Ceremony, “Your Life in France”

Post Author: JP Basileo

Reflective thoughts and a will to forget are at odds with each other in the new Ceremony video for their track, “Your Life in France.” The video opens with an image indicating the past: an old-timey music box, in classic black-and-white, playing some archaic chime. Then the track starts, a quick tempo and simply-stated single-note guitar riff. Singer Ross Farrar’s bellowed vocals create the façade of a pop-tune, as scenes of the everyday take the screen: a groggy wake-up, brushing teeth, putting on a record, writing in a journal. Farrar’s lyrics soon betray the song’s sunniness, as the camerawork flickers in chaotic cuts from a fist clenching to lit cigarettes. Written as an open letter of persuasion, it’s not necessarily to win someone back, but rather, to ask them to remember things the way he does, or to see things the way he saw them. There’s hopeful expectation in lines like, “Give your heart and soul to me,” contrasting against realities and the all-too-stifling practicalities in lines like, “…You couldn’t move, you couldn’t be / Love turned into reasoning, became so harrowing.”
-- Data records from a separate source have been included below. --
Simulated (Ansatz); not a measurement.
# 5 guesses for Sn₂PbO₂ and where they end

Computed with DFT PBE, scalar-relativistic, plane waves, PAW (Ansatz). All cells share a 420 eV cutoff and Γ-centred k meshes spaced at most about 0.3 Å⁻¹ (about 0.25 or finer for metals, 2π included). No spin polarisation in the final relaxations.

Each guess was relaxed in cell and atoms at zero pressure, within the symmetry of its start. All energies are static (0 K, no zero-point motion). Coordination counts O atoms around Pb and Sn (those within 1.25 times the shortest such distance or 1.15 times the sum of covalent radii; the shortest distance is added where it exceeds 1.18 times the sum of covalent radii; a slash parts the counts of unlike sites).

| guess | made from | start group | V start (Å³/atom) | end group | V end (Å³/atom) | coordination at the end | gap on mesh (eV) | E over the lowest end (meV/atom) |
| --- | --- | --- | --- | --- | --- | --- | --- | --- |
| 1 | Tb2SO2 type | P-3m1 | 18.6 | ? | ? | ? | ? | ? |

It’s quickly realized as a retrospective look on pinpointed events leading up to what will inevitably be “The Separation,” (and the rest of the breakup painted all over The L-Shaped Man). Its memory flickers in manic rapidity, and the futility of rationalizing, or making sense of it, is present in every image. The visuals alternate between manifestations of frenzied reverie, hopelessly grasping at straws for a why and how: a fluorescent lightbulb on its way out, time stilled in a slow-motion walk across an overpass. It’s like watching sand fall through your fingertips, or cursing at the sky for a loved one to return. It’s the kind of pain that’s beautiful, not in its creation, or depiction, but in its universality. The video ends with Farrar’s city walk winding up exactly where it began, though his expression looks as lost as ever. The music box’s chime returns to hint at the impossibility of escaping the past’s power.

The L-Shaped Man is out May 19 on Matador Records.